I am using a PXI-6115 multifunction analog I/O card to monitor a power supply to assure regulation. I am monitoring 4 different points with a resolution of 1000S/s each. I would like to check each point and determine whether it is withing an acceptable window of operation both above and below the voltage it is supposed to be operating at. If it is out of regulation for a specified period of time, I want to write a chunk of the waveform to a spreadsheet file for analysis.
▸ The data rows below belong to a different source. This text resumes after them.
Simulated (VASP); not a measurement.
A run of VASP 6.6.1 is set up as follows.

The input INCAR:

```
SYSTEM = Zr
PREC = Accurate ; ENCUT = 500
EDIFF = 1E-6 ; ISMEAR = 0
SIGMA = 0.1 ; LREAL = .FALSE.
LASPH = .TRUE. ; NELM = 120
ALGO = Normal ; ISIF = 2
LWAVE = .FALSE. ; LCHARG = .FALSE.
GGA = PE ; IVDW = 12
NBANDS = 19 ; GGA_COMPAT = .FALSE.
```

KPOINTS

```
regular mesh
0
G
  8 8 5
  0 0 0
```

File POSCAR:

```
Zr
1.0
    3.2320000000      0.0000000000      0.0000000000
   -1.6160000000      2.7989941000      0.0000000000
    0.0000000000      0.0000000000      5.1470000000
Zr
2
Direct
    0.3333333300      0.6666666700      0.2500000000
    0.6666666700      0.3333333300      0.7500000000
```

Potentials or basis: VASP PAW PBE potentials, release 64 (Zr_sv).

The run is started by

I have been able to successfully complete a majority of this. The only problem is that I want all of this to happen in the background so that I can also execute numerous other vi's to change various parameters, etc. in order to stress the supply. However, I run
into problems in that some of the voltage levels are customizeable and therefore the thresholds must be changed in order to check the new voltage for regulation. When I change these thresholds, they change immediately, however the ni-daq "read" vi is sometimes a couple seconds behind. So... I am comparing the old voltages with the new thresholds and it tells me that my supply is out of regulation when it is functioning correctly, I am simply looking at old data.

My question is...
Is multithreading this somehow the best solution to this problem? Should I create a separate thread for my supply monitoring vi and give it a higher priority than my test thread in order to service the AI Read vi often enough to keep the buffer caught up and always be reading current data, or is there a non-buffered AI vi that will work better for this situation. Or am I simply asking too much to have it read 4000 S/s and make comparisons and log data all in the background while doing other stuff?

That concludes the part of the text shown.